We live in a world where students are seemingly born with a smartphone in their hand, and as such, it’s our responsibility as educators and adults to help them understand how best to use them. In that sense, why remove those technologies that students own? Why not instead use them for student learning—especially in low-income schools where devices aren’t present in the classroom?
And then there’s the question of technologies that schools and districts consciously elect to push into classrooms. Some regard technology as "the great equalizer," but that doesn’t mean that it’s acted upon fruitfully or equally in all school settings. Just ask Tom Torkelson, CEO of IDEA Public Schools, who spoke about rural education at TFA’s 25th anniversary summit. He’s seen administrators implementing technology in lower-income schools, and has been disappointed in the results.
“I’ve just seen too many examples of ‘iPads for All’ that didn’t work out,” he says.

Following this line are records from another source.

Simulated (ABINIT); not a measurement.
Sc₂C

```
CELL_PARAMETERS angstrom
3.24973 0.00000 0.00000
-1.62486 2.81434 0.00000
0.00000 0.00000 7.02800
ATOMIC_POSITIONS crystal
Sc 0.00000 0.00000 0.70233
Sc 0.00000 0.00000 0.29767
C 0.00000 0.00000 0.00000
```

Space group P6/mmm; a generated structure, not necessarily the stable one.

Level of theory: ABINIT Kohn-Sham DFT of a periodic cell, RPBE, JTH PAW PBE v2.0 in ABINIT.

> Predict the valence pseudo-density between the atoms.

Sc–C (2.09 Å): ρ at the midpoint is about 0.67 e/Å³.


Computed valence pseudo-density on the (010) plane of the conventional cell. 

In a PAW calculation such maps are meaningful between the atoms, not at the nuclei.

Sure, some of the aforementioned issues may stem from the design or cost of the technologies themselves. But instead of blaming the tools themselves, Gym suggested, we should pay closer attention to how they’re implemented.
In my mind, there are five big implementation issues in my mind that rise to the top—and I bill them as “we” problems, because I know I’ve been guilty of every single one of them in the past.
Issue #1: We punish kids for using technology that feels natural to them.
The punishment issue is a huge concern for me—but I’m far from the only one. Former Los Angeles Unified Superintendent John Deasy brought it up on a panel at Teach for America’s recent summit when he shared his frustrations (see below) over lower-income students getting suspended and expelled for matters like tardiness and—yes—bringing cell phones to school.
When Deasy joined LAUSD, 53K suspensions a year, majority young men of color for 1-time, small incidents. #TFA25
— Mary Jean (@omalleymj) February 6, 2016
Now, I’m certainly not a fan of students breaking the rules, but I wonder whether we need remove any student-owned technologies from school altogether. Some districts, like the New York City public school district, are expressing more leniency towards this, but it’s far from the majority.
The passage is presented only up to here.